You can upgrade to this release directly from 6.5.x or later (e.g. 6.5.27) as well as from 7.0 Beta 3 (i.e. 7.0.6) and 7.0 RC (i.e. 7.0.7). If you want to upgrade to 7.0 from 6.0 or earlier, it is recommended that you upgrade to MemSQL 6.8 first before upgrading to 7.0.
After you have finished upgrading, please see the Post-Upgrade Considerations section for additional information on behavioral changes in MemSQL 7.0 that you should be aware of.
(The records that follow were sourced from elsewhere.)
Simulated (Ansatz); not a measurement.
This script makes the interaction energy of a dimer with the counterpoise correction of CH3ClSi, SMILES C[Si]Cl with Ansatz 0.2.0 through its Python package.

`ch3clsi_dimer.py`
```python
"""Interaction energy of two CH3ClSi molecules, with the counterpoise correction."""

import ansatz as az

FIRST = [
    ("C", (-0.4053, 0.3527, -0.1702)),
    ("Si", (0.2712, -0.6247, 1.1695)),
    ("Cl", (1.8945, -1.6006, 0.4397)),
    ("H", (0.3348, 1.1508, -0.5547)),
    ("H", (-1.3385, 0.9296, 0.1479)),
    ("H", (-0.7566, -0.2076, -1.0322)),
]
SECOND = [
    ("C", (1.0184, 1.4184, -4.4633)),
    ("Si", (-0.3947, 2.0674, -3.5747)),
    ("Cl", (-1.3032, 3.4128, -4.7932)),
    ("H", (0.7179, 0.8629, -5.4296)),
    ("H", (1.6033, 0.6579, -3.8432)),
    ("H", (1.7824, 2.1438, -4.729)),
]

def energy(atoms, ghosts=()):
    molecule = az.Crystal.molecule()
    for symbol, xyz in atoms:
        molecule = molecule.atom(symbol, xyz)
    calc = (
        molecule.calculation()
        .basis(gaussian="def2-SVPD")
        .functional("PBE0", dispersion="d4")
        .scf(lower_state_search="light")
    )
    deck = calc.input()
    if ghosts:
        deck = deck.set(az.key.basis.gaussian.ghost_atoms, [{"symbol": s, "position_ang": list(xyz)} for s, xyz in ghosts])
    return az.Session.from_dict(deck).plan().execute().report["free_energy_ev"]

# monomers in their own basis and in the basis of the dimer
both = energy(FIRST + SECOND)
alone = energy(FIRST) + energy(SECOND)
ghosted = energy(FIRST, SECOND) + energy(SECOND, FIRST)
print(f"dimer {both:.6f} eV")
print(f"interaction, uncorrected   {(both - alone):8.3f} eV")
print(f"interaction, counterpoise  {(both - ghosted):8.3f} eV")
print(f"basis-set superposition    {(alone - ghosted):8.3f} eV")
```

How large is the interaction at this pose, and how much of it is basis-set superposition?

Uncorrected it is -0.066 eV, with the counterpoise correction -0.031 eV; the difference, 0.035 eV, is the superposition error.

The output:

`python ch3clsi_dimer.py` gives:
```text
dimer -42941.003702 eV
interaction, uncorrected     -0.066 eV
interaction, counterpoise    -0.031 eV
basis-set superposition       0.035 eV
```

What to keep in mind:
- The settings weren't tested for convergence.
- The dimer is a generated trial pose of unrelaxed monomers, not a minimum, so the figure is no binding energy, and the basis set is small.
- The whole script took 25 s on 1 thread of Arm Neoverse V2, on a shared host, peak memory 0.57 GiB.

Important notes about upgrading
Upgrade duration and behavior
Anticipate a longer upgrade time for each node. At the end of the upgrade process, anticipate a multi-minute delay while final checks are run that ensure the upgrade completed successfully and the cluster is ready for operation. If you connect to the cluster while these post-upgrade checks are running, you will receive an error that the upgrade is still in progress.
Compound keys
In compound keys with the UNIQUE
constraint, if the type of the first column of the key is specified as NOT NULL
, that resulted in non-standard UNIQUE
constraint behavior for any NULL
-able columns in that same compound key. This behavior has been changed in MemSQL v7.0 to treat all columns the same, independent of position in the key, conforming to the SQL standard.
Delete performance
MemSQL 7.0 introduced row-level locking for columnstore update/delete so it can handle more concurrent queries, but for certain scenario it may cause performance degradation (delete on wide table with json column). Set COLUMNSTORE_TABLE_LOCK_THRESHOLD to bypass row-level locking and obtain the previous behavior.
Leaf nodes
In MemSQL 6.x, a leaf node can restart, come back online, and its databases can be queried when the Master Aggregator is offline. In MemSQL 7.0, a leaf node can restart and recover its databases, but it won’t bring them online unless the Master Aggregator is online. In all versions of MemSQL, leaf nodes can safely be restarted when the Master Aggregator is online.
Plancache
Plans in the plancache are dependent upon the specific MemSQL patch version, so when you upgrade to a new MemSQL version, all previously compiled plans will be invalidated. This means that any queries run against the upgraded cluster will force a one-time plan compilation, which results in slower query times the first time those queries are run. After the plans have been recompiled, they will be stored again in the plancache and query latency will return to nominal values.
Replication
Replication is now synchronous in MemSQL 7.0 by default. Fail-overs in MemSQL 7.0 will not occur unless a replica is in sync with its master. While you will never lose data on fail-overs, you could lose availability if your replicas are out of sync and a node goes down. Refer to Replication and Durability and Replay Configuration and Error Handling for more information.
SCHEMA_BINDING
for Views
When upgrading to MemSQL 7.0, SCHEMA_BINDING
for views is off by default. Prior to MemSQL 7.0, SCHEMA_BINDING
for views was on by default. As a result, an error will no longer be issued when deleting a table under a view.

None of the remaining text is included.